North Kitsap Trail Will Be Named After the Man Who Helped Create It
The Hansville Greenway and Wildlife Corridor, a 300-plus acre wildlife preserve with about 8 miles of trails at the northern tip of Kitsap County.
When Sid Knutson was asked if he thought he'd ever see a trail connecting Hood Canal to Puget Sound, he swiftly answered "No."
But now he has, and on Saturday the longtime force behind a Hansville nature preserve and trail network will be honored when it becomes the Sid Knutson Puget Sound to Hood Canal Trail.
The trail is part of the Hansville Greenway and Wildlife Corridor, a 300-plus acre wildlife preserve with about 8 miles of trails at the northern tip of Kitsap County.
In December, Olympic Property Group sold Kitsap County 112 acres and donated 2 ½ acres of easements that finally allowed for the Puget Sound-Hood Canal connection.
But the effort to grow the greenway has been going on since 1991.
"I don't know if we could do it today," said Knutson, 83.
Land is more expensive, and portions of the greenway would have been probably been developed by now.
Legislation establishing a statewide fund for open space, and an allowance for counties to collect a half of a percent tax for open space, opened the door for a project like the greenway, he said.
"Our timing was perfect, I guess," he said.
At 10 a.m. Saturday, the Hansville Greenway Association and Kitsap County Parks and Recreation will dedicate the trail in Knutson's honor at Norwegian Point Park. After the ceremony, people can walk the 4-mile trail, and volunteers will have maps with different routes based on difficulty.
For Knutson, preserving wetlands and open space for wildlife is the primary benefit of the greenway.
He didn't want to get too philosophical about it, but he said that humans get something out of open spaces, too.
"We need them," he said. "I think human beings need it, as well as animals."

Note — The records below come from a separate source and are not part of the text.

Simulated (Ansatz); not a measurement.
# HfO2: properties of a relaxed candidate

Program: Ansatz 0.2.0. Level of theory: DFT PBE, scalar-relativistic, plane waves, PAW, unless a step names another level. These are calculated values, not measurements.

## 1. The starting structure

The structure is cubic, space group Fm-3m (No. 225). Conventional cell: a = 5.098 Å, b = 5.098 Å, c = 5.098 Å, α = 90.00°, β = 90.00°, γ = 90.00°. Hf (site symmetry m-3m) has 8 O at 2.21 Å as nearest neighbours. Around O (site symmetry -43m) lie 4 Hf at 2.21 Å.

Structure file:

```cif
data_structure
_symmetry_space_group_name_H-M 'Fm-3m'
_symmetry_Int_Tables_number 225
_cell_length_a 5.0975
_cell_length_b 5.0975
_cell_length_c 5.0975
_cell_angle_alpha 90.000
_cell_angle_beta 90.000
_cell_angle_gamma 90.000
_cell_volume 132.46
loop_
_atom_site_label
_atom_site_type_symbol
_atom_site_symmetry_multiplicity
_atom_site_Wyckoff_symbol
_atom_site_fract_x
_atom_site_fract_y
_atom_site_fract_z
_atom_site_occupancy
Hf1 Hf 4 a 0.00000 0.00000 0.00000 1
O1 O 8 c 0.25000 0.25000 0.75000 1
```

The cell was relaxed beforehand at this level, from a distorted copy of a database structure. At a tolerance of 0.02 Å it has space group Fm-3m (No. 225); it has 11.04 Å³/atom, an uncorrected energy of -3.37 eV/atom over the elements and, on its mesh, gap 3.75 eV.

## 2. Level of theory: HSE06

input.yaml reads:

Neighborhood planners are now seeing how open spaces — along with the usual neighborhood features like water, sewers and roads — affect the quality of life, he said.
Into the future, the greenway could look into improving trail interconnectivity, and whether there is a benefit in environmental restoration in some areas.
So the trail that bears Knutson's name isn't the final project in the greenway.
"I look at it as a major milestone, but I don't see it as the end," he said.